Spare Tires ~ Understanding Your Type
In our last article we went step by step on how to change your spare tires. But did you know that there is more than one type of spare tire? Today, First Gear goes over the different types of spares and what each one is capable of.
These tires are smaller than your vehicles regular tires. When this is your spare tire you cannot drive faster than 80km per hour. You shouldn’t drive for longer than 100 kilometers and you should keep in mind that the spare will have less traction than your regular tires.
Full Size Spare
Many new trucks and SUV’s are equipped with a full-size spare. if the spare is in good condition and is the same as the other tires on your vehicle, you are safe to drive on it for as long as you like. If it is a different brand or tread pattern, it’s recommended that you replace it as soon as you can. Driving with tires that don’t match can result in poor traction and handling. While a full-size spare is heavier and requires a larger space for storage, these tires are more durable and can handle a drive similar to a regular tire.

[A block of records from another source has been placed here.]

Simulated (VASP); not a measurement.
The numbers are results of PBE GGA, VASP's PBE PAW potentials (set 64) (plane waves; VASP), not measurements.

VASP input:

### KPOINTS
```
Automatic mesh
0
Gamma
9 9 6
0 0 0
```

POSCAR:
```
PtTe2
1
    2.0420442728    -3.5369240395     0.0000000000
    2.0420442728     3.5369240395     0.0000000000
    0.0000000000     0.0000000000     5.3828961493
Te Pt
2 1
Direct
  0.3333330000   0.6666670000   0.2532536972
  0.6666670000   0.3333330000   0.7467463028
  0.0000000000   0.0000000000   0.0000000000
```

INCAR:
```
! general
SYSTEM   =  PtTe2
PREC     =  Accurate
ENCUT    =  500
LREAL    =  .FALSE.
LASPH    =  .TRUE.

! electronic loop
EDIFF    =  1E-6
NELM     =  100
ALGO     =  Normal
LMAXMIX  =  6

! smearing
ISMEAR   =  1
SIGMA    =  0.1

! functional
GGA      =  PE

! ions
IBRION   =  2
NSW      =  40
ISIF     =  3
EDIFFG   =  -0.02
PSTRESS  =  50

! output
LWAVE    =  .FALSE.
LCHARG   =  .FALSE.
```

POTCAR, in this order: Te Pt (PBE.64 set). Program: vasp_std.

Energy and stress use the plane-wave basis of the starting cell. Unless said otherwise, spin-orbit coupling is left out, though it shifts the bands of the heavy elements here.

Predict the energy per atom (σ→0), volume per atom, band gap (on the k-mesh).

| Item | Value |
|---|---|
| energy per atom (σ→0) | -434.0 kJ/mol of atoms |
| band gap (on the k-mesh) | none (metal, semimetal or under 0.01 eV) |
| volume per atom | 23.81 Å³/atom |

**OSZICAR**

These are newer versions of spare tires. They maintain pressure even after a puncture. The tire remains inflated for about 80 kilometers after being punctured. The tire’s sidewalls are heavily reinforced to support the vehicle when the air pressure is low or even when the tire has lost all its pressure. Run flats are tougher than a space saver or a full-size spare tire. You will have to slow your speed to 80 kilometers per hour. If the puncture is on the side wall or the object hit is large you will still have to change the tire. Run Flats are significantly more expensive than standard tires. If your vehicle has run flats it most likely is not equipped with a spare and will have to be replaced.